What I’ve learned about copywriting – best read with cake.

It’s my birthday today. An opportunity to take stock. And eat cake.

So in lieu of party bags, I’d like to share with you some of the things we’ve learned about the commercial copywriting process.

For example:

  • What skills and attributes do copywriters need more than any others?
  • What’s more important – process or creativity?
  • Why do we all need to take a big bite of humble pie every now and then?

Let’s find out…

Commitment

Commercial writers work hard to ensure every word works. We know that if our copy is as compelling and as target-oriented as it should be, we’ve done a good job.

But sometimes it’s tough.

When you’re writing your umpteenth product sheet about superconductors, socks or Zizzer Zoof Seeds, it’s hard to keep the enthusiasm going.

So our ongoing commitment is crucial. Because we know that if our enthusiasm flags, so does the quality of our content.

What do we do to keep my enthusiasm going?

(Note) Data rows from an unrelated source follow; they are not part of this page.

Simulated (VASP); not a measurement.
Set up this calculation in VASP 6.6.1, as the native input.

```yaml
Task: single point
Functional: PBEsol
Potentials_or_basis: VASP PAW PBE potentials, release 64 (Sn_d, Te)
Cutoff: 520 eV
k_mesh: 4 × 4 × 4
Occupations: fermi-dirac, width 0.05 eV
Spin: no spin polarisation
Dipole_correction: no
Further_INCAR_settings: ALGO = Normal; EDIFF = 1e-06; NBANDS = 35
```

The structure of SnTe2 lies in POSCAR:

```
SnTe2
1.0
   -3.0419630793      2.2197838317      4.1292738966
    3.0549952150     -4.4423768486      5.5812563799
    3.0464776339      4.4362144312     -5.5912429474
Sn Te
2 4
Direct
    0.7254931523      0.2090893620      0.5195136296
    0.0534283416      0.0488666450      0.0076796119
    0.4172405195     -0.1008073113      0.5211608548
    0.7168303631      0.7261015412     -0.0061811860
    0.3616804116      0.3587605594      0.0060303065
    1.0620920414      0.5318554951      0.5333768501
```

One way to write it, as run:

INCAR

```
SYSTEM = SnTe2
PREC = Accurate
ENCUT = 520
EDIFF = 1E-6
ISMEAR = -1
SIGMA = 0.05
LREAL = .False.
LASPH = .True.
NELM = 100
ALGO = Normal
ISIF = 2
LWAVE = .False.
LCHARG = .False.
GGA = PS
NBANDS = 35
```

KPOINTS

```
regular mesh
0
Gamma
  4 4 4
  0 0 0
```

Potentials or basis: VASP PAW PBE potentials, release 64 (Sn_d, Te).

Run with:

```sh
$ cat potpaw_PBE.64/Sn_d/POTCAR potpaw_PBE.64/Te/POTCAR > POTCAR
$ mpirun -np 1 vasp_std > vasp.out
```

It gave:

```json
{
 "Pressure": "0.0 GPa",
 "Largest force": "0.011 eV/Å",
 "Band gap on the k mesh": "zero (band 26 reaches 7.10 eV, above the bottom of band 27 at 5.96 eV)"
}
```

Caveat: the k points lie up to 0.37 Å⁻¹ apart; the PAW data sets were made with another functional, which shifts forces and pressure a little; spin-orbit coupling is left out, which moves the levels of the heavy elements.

  1. We need to like or admire the product or service.
  2. We need to get a good relationship going with the product or service provider.
  3. We need to think like the customer.

That’s all it takes. Any one of those things is enough. And we know that if we can’t do any of them, it probably isn’t the right project for us.

This realisation is liberating. It gives us a fool-proof system for ensuring we can commit to every project. We can give our clients just what they need to sell their goods and services convincingly.

Clarity

Clear Comms was originally set up thanks to a bit of a clarity crusade. Five years later, it still is. So why are we still so stoked up about this?

Like most other copywriters, we care about the craft of copywriting. We care what people think of our industry when we tell them what we do.

But there’s more to it than professional pride…

Great copy can be as affecting as art, music or literature. The right combination of words, phrased in just the right way can change perceptions. Or move people to take action. Or make them feel better. And the beauty of it is that they don’t even have to be long words. Sometimes the simplest words, carefully chosen, can be the most powerful.

So of course, we care about clarity.

Most overblown business-speak is needlessly complex and unnecessarily confusing. It uses more words to say less. It puts its audience on the back foot and keeps them on the outside, looking in.

Great copywriting should be direct and accessible. After all, it’s got a job to do. It’s got information to impart, friends to win and sales to make. That’s why concise copy, short sentences, and clear propositions make all our jobs easier.

Personality

There is way too much bland, innocuous and identikit copy out there.

Good copywriting has personality. Lots of it. It’s got a distinctive tone of voice too. It needs to reflect us and our companies, however brash, ballsy or relentlessly uncompromising they are.

Business copy can be surprising too. In ‘Talk like TED,’ the author Carmine Gallo says that, according to the neuroscientists she’s interviewed, “novelty is the single most effective way to capture a person’s attention.” So the best sales copy will always intrigue you and inspire you to find out more.

Like us, you probably prefer sales copy that plays it softly-softly. We don’t want it to bash us over the head with the benefits, we’d rather it give us a comfy chair for the riveting story it’s going to tell.

So, my advice is – make sure your web copy talks like you. Leave out blatant sales messages when you can and give it a big dash of your personality.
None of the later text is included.